As remembering this huge number of addresses is a bit inconvenient, we created Domain Name Service, or DNS for short. A “domain name” usually (but not always) consist of two strings of letters, separated by dots (e.g. polonkai.eu, gmail.com, my-very-long-domain.co.uk, etc.), and a hostname is a domain name occasionally prefixed with something (e.g. www.gmail.com, my-server.my-very-long-domain.co.uk, etc.) One of the main jobs of DNS is to keep record of hostname/address pairs. When you enter gmail.com (which happens to be both a domain name and a hostname) in your browser’s address bar, your computer asks the DNS service if it knows the actual address of the building that people call gmail.com. If it does, it will happily tell your computer the number of that building.

Another DNS job is to store some meta data about these domain names. For such meta data there are record types, one of these types being the Mail eXchanger, or MX. This record of a domain tells the world who is handling incoming mails for the specified domain. For gmail.com this is gmail-smtp-in.l.google.com (among others; there can be multiple records of the same type, in which case they usually have priorities, too.)

One more rule: when two computers talk to each other they use so called protocols. These protocols define a set of rules on how they should communicate; this includes message formatting, special code words and such.

From your computer to the mail server

Your MUA has two settings called SMTP server address SMTP port number (see about that later). SMTP stands for Simple Mail Transfer Protocol, and defines the rules on how your MUA, or another mail handling computer should communicate with a mail handling computer when sending mail. Most probably your Internet Service Provider gave you an SMTP server name, like smtp.aol.com and a port number like 587.

When you hit that send button of yours, your computer will check with the DNS service for the address of the SMTP server, which, for smtp.aol.com, is 64.12.88.133. The computer puts this name/address pair into its memory, so it doesn’t have to ask the DNS again (this technique is called caching and is widely used wherever time consuming operations happen).

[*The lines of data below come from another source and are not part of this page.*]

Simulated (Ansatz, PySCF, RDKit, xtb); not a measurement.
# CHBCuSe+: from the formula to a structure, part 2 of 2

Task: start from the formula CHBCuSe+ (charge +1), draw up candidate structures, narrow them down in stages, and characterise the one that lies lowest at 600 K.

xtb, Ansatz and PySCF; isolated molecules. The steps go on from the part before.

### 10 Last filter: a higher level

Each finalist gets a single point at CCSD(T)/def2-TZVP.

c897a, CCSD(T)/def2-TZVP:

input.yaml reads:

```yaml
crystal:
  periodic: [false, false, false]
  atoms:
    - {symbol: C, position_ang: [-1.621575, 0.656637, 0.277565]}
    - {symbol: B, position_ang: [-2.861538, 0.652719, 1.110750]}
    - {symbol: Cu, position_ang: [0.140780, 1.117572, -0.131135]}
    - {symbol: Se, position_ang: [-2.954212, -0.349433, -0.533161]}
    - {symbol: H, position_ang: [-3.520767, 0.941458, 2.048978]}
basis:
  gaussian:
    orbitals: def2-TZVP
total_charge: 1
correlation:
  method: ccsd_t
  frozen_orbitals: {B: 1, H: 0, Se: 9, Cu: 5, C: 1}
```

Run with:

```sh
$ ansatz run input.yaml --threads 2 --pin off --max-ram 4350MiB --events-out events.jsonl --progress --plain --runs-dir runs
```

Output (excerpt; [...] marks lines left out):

Then it will send your message to the given port number of this newly fetched address. If you imagined computers as office buildings, you can imagine port numbers as departments and there can be 65535 of them in one building. The port number of SMTP is usually 25, 465 or 587 depending on many things we don’t cover here. Your MUA prepares your letter, adding your e-mail address and the recipients’, together with other information that may be useful for transferring your mail. It then puts this well formatted message in an envelope and writes “to building 64.12.88.133, dept. 587”, and puts it on the wire so it gets there (if the wire is broken, the building does not exist or there is no such department, you will get an error message from your MUA). Your address and the recipient’s address are inside the envelope; other than the MUA, your own computer is not concerned about it.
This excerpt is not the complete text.